Why do you persist in irritating everybody?
Steve Brown February 7th, 2011
As you know, for months now, I've been working on a new book, Three Free Sins! God's Surprising Gift. I just finished the manuscript!
As soon as I finish writing you, I'm getting drunk. (Given that I don't consume alcoholic beverages, one beer ought to do it.)
Okay. I won't. But the thought is a pleasant one…transcendence in a bottle.
As I read over what I've written, some of it seems to me to be very good, some of it not half bad and some of it so bad I wince. Trouble is, I'm not sure which is which. I'm sure the editors will tell me…and I'll wonder where they were when the page was blank.
Most of yesterday and this morning, I've worked on the last chapter. It is, as in some of my other books, a Q & A chapter in an attempt to ameliorate the damage I did in all the other chapters and thereby keep my job. The title of the chapter is Are you Crazy? Because that chapter is on my mind (and I always write to you with whatever is on my mind at the time), I'm going to share with you some of the answers to some of the questions in that last chapter.
Well, are you crazy?
Sometimes I think so. In fact, the things we Christians say we believe are quite crazy. We believe that there is a God who created everything, and especially and lovingly created us. We believe that creator God is in charge of all that creation and directs it for his purposes. Then we believe that the same God humbled himself and became a man, walking our dirty roads, hanging out with the worst of us, and then hanging on a cross for his people. We believe that that dead man got out of a grave and walked around, was taken up to heaven and will return to clean up the mess.
If you believe that, you'll believe anything!

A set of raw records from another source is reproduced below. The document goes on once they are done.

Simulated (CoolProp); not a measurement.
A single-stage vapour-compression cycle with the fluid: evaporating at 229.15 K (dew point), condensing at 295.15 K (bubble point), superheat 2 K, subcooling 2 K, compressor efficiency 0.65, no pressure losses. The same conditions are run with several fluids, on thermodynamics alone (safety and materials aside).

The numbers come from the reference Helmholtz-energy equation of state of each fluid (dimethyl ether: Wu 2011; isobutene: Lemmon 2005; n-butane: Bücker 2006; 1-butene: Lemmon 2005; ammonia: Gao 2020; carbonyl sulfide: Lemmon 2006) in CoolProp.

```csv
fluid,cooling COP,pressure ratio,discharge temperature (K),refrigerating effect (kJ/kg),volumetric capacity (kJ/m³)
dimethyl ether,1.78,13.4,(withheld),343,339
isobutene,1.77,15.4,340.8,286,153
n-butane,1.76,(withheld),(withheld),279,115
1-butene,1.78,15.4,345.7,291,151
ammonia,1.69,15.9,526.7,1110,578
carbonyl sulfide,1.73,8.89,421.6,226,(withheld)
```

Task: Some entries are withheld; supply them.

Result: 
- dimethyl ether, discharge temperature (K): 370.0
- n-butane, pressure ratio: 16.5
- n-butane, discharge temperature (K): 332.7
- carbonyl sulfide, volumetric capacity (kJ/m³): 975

But if that doesn't cause you to wince, this will. The Bible teaches that God likes us a lot. And that our sin isn't the issue and it was covered on the cross. Not only that, we believe that the "goodness" of Christ himself was given to us and we stand good before God because of that gift.
Paul called the Gospel the "foolishness of God" and said it "pleased God through the folly of what we preach to save those who believe…" (1 Corinthians 1:21).
There is a sense in which what seems logical, balanced and reasonable probably isn't the Gospel, but people trying to create a God who they think ought to exist. That's called "religion" and it's easy to win arguments with that religion. The truth of the Gospel is so foolish that you have to get it rather than understand it. If you don't get it, those who do seem crazy.
Why do you persist in irritating everybody? Free sins??? That's outrageous! Why don't you write and teach in a normal way?
I've tried to say it in a normal way. Nobody listens. So I decided to ditch the theological and religious words, and to be as outrageous as God was in his giving of himself for us. It sometimes makes people angry but they do listen.
What about discipline? You very conveniently avoid Hebrews 12:7. It says, in case you don't know, "It is for discipline that you have to endure. God is treating you as sons. For what son is there whom his father does not discipline?"
The reason I don't refer to that very often is that it is the weapon of choice in the hands of the manipulators. They (and me on occasion) give the gift with one hand and take it away with the other. In other words: God loves us without condition; but if you don't respond appropriately to his love, he'll take you out to the woodshed and you won't be able to walk for a week.
What's with that?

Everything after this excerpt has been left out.